Hochwasser is literally just high water. Typically, this means that the water level in a body of water is higher than average. For example, a river in my hometown has a level gauge at one spot (very simple design, it’s but a ruler fixed to some concrete) which anyone can access. So when walking the dog I would check the level for fun. The usual level was 55–60 cm but after periods of heavy rain or when the snow in the mountains melted in late spring it might rise to 100 cm. This would be Hochwasser – but this posed no danger to anybody because the embankment on either side was about 4 m above the river bed.

Hochwasser also applies to the sea. High tide is Tidenhochwasser (Tide is the German word for tide) but one can omit the Tide if it is not necessary for clarity.

Flut is closely related to the verb etwas fluten which means to flood something. Technically, this is derived from the movement of the water as it proceeds to flood whatever it is flooding, so the Flut would be the process of the water crossing any levees meant to contain it and flowing into the land behind.

It can also mean a large mass of water flowing with a strong current. If, for example, a reservoir behind a dam needs to be emptied because large amounts of rain are expected upstream, one can describe the water leaving the reservoir and its movement downstream as die Fluten (usually plural). Note that in this example the Flut part also refers to something that does not result in any water being outside of the usual riverbed.

Furthermore, fluten, the verb, and eine Flut, the noun, can be used figuratively when referring to a large influx of something. For example, if a politician proposes an unpopular measure, they might suddenly be facing ‘eine Flut von Beschwerden’.
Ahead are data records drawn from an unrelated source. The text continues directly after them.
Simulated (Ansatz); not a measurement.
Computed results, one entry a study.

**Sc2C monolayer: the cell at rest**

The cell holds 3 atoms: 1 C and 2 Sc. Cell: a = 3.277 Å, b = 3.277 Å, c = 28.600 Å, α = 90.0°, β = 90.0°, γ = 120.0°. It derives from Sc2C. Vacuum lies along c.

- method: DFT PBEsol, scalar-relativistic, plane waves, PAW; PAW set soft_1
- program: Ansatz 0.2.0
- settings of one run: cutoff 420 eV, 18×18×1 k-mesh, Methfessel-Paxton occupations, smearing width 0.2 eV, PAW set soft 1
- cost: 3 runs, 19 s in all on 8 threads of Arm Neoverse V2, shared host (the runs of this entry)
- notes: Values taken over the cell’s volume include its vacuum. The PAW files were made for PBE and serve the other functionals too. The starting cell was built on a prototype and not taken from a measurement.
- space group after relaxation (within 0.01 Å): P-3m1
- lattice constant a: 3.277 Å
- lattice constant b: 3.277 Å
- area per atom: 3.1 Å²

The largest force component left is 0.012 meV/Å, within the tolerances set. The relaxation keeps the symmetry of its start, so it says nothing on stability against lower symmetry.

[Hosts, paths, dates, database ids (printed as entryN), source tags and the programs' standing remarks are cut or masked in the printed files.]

Finally, when referring to the sea die Flut technically and correctly refers to rising tide (i.e. water coming in or any moment in time between low tide and high tide) but colloquially nowadays also refers to high tide itself (although that is technically Hochwasser as noted above). Spring tide and storm tide are translated as Springflut and Sturmflut, so these two words also use Flut.

Überschwemmung derives from the verb überschwemmen which in turn derives from the verb schwemmen. Schwemmen means to soak something (with water). To go from there to überschwemmen, the prefix über- does what it usually does: the prefixed verb now means soaking something by water flowing over it (and usually staying there). This word is different from the other two in that it practically always refers to a state where water is where it should not be.

These three words aren’t the only words to describe flooding; for example, Überflutung is also somewhat commonly used.

Furthermore, if you look at real-world examples like the Wikipedia article about the floods of 2002, you will notice that the three words are used back and forth to describe the flooding with übersch- leading to a slightly smaller number of search results than flut or hochw-. Thus, any differences between the three (or others) are usually technicalities, nuances or something along that line.